Keeping a clean room was never really a forte of mine. I’m not strong with continuous maintenance. I prefer cleaning-up in cycles. Cleaning up frequently, rather than daily: to reorganize and get stuff in order, or where I want stuff to be. This was at odds with my family when I was growing up, given that the house was cleaned up and reorganized on a daily basis: to ensure things were never out of place. My mum’s philosophy towards things is that they should always be where you expect them to be. The problem is that for me, that’s very different to what typical organization looks like. I expect things to be where I’ve mapped out a place for them in my brain – which is often not where you’d intuitively grab for things.
This made moving into the hostel a lot easier. I no longer had to organize in a manner that suited aesthetics or suited how my parents wished for things to be organized. I could organize the way I wanted to. That freedom was something I found very liberating for a long time, because while I could keep the room clean – I didn’t have to bother too much about its aesthetics. Something I learned pretty quickly though is that aesthetics matter; and they matter because they often reveal how organized a place is. I learned to organize in a way that looked presentable. My University instituted this clean room award thing: an award I derided and laughed at, but hoped I’d win. If nothing, just to show my parents I had this clean room I actually maintained without their interventions.

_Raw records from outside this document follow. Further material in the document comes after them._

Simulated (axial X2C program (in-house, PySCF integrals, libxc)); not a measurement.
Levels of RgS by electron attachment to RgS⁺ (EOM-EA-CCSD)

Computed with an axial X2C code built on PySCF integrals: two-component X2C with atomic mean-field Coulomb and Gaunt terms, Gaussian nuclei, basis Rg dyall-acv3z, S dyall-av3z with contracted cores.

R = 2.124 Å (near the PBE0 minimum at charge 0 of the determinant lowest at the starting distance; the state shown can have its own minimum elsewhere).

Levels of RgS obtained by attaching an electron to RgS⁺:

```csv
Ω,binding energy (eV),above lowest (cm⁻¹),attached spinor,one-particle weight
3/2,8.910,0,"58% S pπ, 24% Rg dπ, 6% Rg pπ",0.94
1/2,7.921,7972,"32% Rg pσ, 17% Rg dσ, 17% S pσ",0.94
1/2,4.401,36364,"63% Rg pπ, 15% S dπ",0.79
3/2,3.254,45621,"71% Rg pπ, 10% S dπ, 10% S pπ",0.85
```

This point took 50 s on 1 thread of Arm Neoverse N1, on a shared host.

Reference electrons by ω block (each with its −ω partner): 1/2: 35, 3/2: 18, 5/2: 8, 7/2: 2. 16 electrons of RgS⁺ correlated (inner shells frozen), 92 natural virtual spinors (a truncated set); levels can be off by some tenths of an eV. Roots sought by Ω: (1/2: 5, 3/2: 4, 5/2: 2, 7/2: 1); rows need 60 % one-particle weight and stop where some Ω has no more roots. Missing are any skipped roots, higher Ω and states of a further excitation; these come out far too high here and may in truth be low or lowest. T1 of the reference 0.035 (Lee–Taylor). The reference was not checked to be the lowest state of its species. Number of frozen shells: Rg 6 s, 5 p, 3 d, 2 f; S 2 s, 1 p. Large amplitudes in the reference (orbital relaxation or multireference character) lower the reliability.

Each time I come back to campus I have to undertake a massive cleaning effort. It takes ages, and honestly is one of the most cathartic things I do when I come back for a new semester. It makes this place feel like home again. I know I’m not going to win that clean room award. Of that I’m very certain. But, I know that my room is clean. It’s the cleanest it will be for the rest of the semester. I’ll take that and move forward.